A Bar Suspended by Two Wires

Discussion in 'Homework' started by Ingolf, Dec 7, 2010.

  1. Ingolf

    Ingolf Well-Known Member

    A nonuniform, horizontal bar of mass m is supported by two massless wires against gravity. The left wire makes an angle phi_1 with the horizontal, and the right wire makes an angle phi_2. The bar has length L.

    [​IMG]

    Find the position of the center of mass of the bar, x, measured from the bar's left end.
    Express the center of mass in terms of L, phi_1, and phi_2.
     
    Last edited: Dec 7, 2010
  2. 3.14159

    3.14159 Well-Known Member

    zz
    Edit: I wrote ZZ coz i have no idea how to solve this question, not because i think that this problem is lacking data. I wouldnt know if it is.
     
    Last edited: Dec 9, 2010
  3. Shamanics

    Shamanics Banned

    The problem is lacking data.
     
  4. Ingolf

    Ingolf Well-Known Member

    No it wasn't. I finally solved it using equilibrium.
     
    Last edited: Dec 13, 2010
  5. Shamanics

    Shamanics Banned

    Show me your solution, I insist the problem lacks data.
     
  6. Kriegskanzler

    Kriegskanzler Well-Known Member

    How exactly were you able to solve this? And what formula? Torque?
     
  7. Mr.DarC

    Mr.DarC Well-Known Member

    How did you use equilibrium?

    The strings are massless so mg=0
     
  8. Ingolf

    Ingolf Well-Known Member

    My solution:

    The bar is in equilibrum so the net torque and forces acting on it must be zero. I take the torque of the left end of the bar.

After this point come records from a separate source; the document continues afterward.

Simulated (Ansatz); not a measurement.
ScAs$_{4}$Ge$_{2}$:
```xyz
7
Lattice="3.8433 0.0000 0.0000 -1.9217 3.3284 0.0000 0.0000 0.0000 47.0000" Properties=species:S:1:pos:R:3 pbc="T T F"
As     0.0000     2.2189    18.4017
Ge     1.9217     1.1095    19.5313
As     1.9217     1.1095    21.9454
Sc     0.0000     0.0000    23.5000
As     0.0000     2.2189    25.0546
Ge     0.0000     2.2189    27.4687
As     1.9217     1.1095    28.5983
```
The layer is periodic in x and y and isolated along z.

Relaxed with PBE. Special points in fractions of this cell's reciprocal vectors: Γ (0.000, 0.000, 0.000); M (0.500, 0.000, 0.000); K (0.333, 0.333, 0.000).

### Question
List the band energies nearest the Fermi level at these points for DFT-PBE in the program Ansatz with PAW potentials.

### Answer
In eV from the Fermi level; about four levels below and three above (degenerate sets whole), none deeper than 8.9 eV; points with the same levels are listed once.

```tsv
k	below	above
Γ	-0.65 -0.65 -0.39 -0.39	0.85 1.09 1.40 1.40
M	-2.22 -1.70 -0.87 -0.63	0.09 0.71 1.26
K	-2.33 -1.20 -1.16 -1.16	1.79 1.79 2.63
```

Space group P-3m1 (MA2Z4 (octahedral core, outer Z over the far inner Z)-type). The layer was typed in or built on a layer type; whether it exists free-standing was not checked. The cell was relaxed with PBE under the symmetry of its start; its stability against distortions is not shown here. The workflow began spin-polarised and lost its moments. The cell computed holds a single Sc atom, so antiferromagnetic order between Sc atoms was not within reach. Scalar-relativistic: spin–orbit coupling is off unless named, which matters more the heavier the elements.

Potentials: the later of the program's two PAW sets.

    The formula for the net torque looks like this:

    (1) L*T_2*sin(phi_2)-w*x=0

    where T_2 is the tension in wire #2 and w is the weight of the bar (m*g).

    The net forces in x- and y-directions must also be 0, so we have

    (2) F_x: T_2*cos(phi_2)-T_1*cos(phi_1)=0
    (3) F_y: w-T_1*sin(phi_1)-T_2*sin(phi_2)

    where T_1 is the tension in wire #1. I have taken the positive y-direction to be downward so that w (weight) is positive.

    By rearranging (2) I get that

    (4) T_1/T_2=cos(phi_2)/cos(phi_1)

    I solve for x in (1) and get

    (5) x=L*T_2*sin(phi_2)/w

    Solving for w in (3) and inserting in (5) gives

    (6) x=L*T_2*sin(phi_2)/(T_1*sin(phi_1)+T_2*sin(phi_2))
    x=L/((T_1/T_2)*(sin(phi_1)/sin(phi_2))+1)

    By inserting (4) in (6) I get that

    x=L/(cos(phi_2)*sin(phi_1)/(cos(phi_1)*sin(phi_2))+1)
    x=L/(tan(phi_1)*tan^(-1)(phi_2)+1)=L/(tan(phi_1)/tan(phi_2)+1)
     
  9. Shamanics

    Shamanics Banned

    I guess you dont use flexibility at all.... But meh, that is ok.
     
    Last edited: Dec 12, 2010